Generalized Linear Regression

As outlined in the section Generalized Linear Models in Chapter 3: Introduction to Statistical Modeling with SAS/STAT Software, the class of generalized linear models generalizes the linear regression models in two ways:

  • by allowing the data to come from a distribution that is a member of the exponential family of distributions

  • by introducing a link function, $g(\cdot )$, that provides a mapping between the linear predictor $\eta = \mb {x}’\bbeta $ and the mean of the data, $g(\mr {E}[Y]) = \eta $. The link function is monotonic, so that $\mr {E}[Y] = g^{-1}(\eta )$; $g^{-1}(\cdot )$ is called the inverse link function.

One of the most commonly used generalized linear regression models is the logistic model for binary or binomial data. Suppose that Y denotes a binary outcome variable that takes on the values 1 and 0 with the probabilities $\pi $ and $1-\pi $, respectively. The probability $\pi $ is also referred to as the success probability, supposing that the coding $Y=1$ corresponds to a success in a Bernoulli experiment. The success probability is also the mean of Y, and one of the aims of logistic regression analysis is to study how regressor variables affect the outcome probabilities or functions thereof, such as odds ratios.

The logistic regression model for $\pi $ is defined by the linear predictor $\eta = \mb {x}’\bbeta $ and the logit link function:

\[  \mr {logit}(\mr {Pr}(Y=0)) = \log \left( \frac{\pi }{1-\pi } \right) = \mb {x}’\bbeta  \]

The inversely linked linear predictor function in this model is

\[  \mr {Pr}(Y = 0) = \frac{1}{1+\exp (-\eta )}  \]

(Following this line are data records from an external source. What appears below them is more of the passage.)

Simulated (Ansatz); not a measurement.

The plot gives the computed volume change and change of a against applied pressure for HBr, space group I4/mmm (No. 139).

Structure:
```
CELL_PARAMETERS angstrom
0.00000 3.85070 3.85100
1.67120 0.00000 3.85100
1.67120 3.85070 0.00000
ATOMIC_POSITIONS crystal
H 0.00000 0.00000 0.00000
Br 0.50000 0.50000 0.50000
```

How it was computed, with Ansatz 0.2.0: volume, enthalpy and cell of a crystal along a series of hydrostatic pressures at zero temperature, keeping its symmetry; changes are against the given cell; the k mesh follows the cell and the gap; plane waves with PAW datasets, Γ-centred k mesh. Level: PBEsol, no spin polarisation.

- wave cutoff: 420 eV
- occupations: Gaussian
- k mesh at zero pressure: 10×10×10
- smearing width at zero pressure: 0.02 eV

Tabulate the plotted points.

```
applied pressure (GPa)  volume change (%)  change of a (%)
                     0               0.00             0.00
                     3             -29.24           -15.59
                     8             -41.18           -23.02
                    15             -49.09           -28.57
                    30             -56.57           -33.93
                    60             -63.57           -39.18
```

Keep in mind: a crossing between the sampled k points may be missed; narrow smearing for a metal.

The dichotomous logistic regression model can be extended to multinomial (polychotomous) data. Two classes of models for multinomial data can be fit by using procedures in SAS/STAT software: models for ordinal data that rely on cumulative link functions, and models for nominal (unordered) outcomes that rely on generalized logits. The next sections briefly discuss SAS/STAT procedures for logistic regression. For more information about the comparison of the procedures mentioned there with respect to analysis of categorical responses, see Chapter 8: Introduction to Categorical Data Analysis Procedures.

The SAS/STAT procedures CATMOD, GENMOD, GLIMMIX, LOGISTIC, and PROBIT can fit generalized linear models for binary, binomial, and multinomial outcomes.